8-Nov-2001 (Thu)

Halloween was a blast! There were a lot of amazing costumes. We had quite a lot of people show up, but it felt like more than it actually was, because on Halloween, people take up way more space than usual, with the wings and rakes and bustles and so on. There are some pictures in the gallery. But not nearly enough! I saw a lot of people there with cameras, but only two folks have sent me their pictures. If you took any, please send them my way.

Last night, we tried something new: the Connect party was upstairs in the lounge only, instead of in the main room. We just made a path from the front door to the stairs, and did everything in the back. It worked out pretty well; for the number of people we got last night, that was a more appropriate sized space; we didn't have to worry about getting over the "it feels empty in here" hump.
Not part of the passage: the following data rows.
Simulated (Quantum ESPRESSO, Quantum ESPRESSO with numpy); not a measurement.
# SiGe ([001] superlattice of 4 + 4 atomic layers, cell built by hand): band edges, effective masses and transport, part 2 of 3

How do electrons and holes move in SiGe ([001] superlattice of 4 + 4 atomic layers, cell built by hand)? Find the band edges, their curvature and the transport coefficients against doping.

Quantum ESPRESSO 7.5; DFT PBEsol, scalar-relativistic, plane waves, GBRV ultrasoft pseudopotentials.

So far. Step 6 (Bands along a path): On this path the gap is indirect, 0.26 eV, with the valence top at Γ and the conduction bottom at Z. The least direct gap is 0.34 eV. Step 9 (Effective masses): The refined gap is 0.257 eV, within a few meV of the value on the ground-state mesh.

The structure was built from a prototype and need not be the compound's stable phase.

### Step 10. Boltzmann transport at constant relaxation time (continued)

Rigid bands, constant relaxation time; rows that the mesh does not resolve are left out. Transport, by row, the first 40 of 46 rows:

Of course, webcasting from there turned out to be an adventure. We'd never actually tried to webcast from the lounge before, you see. Months ago, I was told that it was all set up and ready to go, but of course in my boundless optimism, I believed that, and never tested it. Well, I didn't really believe it, but I knew we weren't going to be webcasting from there right away, so I didn't test it right away, and in the meantime I forgot. So about an hour before doors, I started trying to figure out what cables went where, and trying to decipher the cryptic labels on them (asking myself "what could `slave 2 return' possibly mean in this context? `return' to where?") Well, by the time doors opened, I had figured out what I think the intent of the various cables was, but of course, they weren't actually hooked up to the DJ coffin! So it was a mad scramble to find appropriate connectors (thankfully Dan, one of the promoters, carries a huge first-aid kit of connectors with him everywhere.) Meanwhile, the house lights were down, and we were open. And still no webcast. Well, I still don't know what the problem was, but the cables that (seemed to be) the ones running from the lounge to the webcast machine, weren't.

So we finally got the webcast working by feeding the lounge coffin into the main room coffin, and webcasting in the usual way. This was tricky, as we didn't have any long cables. But, we managed to scrounge together enough cables by connecting a bunch of our microphone cables end-to-end; running that from the lounge coffin down to the main stage; and from there, we did it like we do when someone is DJing from the stage: we plugged into the snake head, which got us up to the live board on the main room DJ platform; and from there, into the main DJ coffin; and from there, to the webcast.

Kludge-o-riffic! But it worked. Well, except for some weird popping that happened occasionally: probably a grounding problem due to the halfassed way everything was connected together.

Then today I came in, and found that the guy who had done visuals on Halloween had screwed me: he brought in a pair of video screen and his own projectors, so we had two screens showing mirror images of the same thing, which looked really great. But for some unknown reason, he also took my projector down, instead of just not using it. And when he came to get his stuff, his interpretation of "put everything back exactly the way it was" was to hang my projector wrong-side-up; not plug it in; and not do the fine-tuning necessary to make it actually fill more than half of the screen. So again, I'm standing on a ladder half an hour before doors.

And! Apparently last week some prima donna DJ in the lounge actually said to the manager, "if you don't turn up the bass, I'm walking out." The subs were already up as high as they can go without pissing off our neighbors. It's a good thing it's not my job to deal with people like this, because what possible answer could there be to that kind of attitude besides "don't let the door hit you in the ass on the way out"? Well, apparently the answer he was given (hereafter known as the right answer) was "no problem, I'll go see what I can do." Followed by leaving the room, staring at the wall for a minute, coming back, and saying "how's that?" Apparently that was "better." Meaning he'd managed to mark his territory and assert his dominance.

I wish I could be crafty enough to come up with answers like that. But that takes a level of restraint of which I am not capable.